In 2001 Michel Houellebecq published Platform, about a Western-owned sex resort in Asia which is brutally attacked by a Muslim
fundamentalist group. Timing is everything.
The book was written and published just before 9/11/2001, and it eerily
anticipated some of the main themes and the brutality that was seared into our consciousness that month.
Now we have Submission, a 2015 Houellebecq novel about
France in 2022, the fictional year in which France, in a political crisis engendered by
large-scale Muslim immigration, adopts a limited version of Sharia law. Yes, it seems entirely implausible. But reading this book during the recent Paris
attacks was very unsettling. Some of the
novel’s political figures are taken from real life, and to be reading about
them in the book and hearing them on the news the same day is very strange. I’m
not sure of much, but I am pretty sure that we really don’t know where all this
is headed. Fear mongering abounds, and
it seems that just about anything can happen now, be it a swing far to the left
or to the right.
Accidental oracle? |
First, let’s acknowledge that Houellebecq is a French
intellectual, and as such just about everything he produces is cloaked in
abstraction and intellectual tradition.
The protagonist in the novel is a scholar specializing in Huysmans,
hardly an everyday writer for American readers.

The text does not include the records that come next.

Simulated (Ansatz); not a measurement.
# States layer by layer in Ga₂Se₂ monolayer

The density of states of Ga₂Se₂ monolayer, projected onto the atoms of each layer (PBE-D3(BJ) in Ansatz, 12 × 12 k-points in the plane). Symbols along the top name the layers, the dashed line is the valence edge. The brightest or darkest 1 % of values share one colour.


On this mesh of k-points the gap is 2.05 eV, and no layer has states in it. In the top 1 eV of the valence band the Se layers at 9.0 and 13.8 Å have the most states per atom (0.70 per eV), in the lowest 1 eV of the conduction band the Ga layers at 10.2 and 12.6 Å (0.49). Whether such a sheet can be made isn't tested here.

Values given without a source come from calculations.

And much of the cleverness of the book relies on that conceptual
underpinning. The bored protagonist at
the beginning of the novel struggles for sexual and existential
fulfillment. By submitting to Islam at
the end, he ends up exactly where he wants to be, except without the
struggle. In certain ways this parallels
Huysmans life, and that’s the intellectual conceit here. It’s very clever, it’s contrived, it’s
intricately planned, it’s annoyingly abstract.
But how does Houellebecq seemingly anticipate current events
with uncanny accuracy? I’m sure he’s not
happy that Paris was attacked, but he can’t be discontent that sales of his
book will undoubtedly skyrocket as a result. The book has a ‘look at me!’ smugness about it
that is not attractive. A bit too
clever, too abstract, and also perhaps unsettlingly plausible.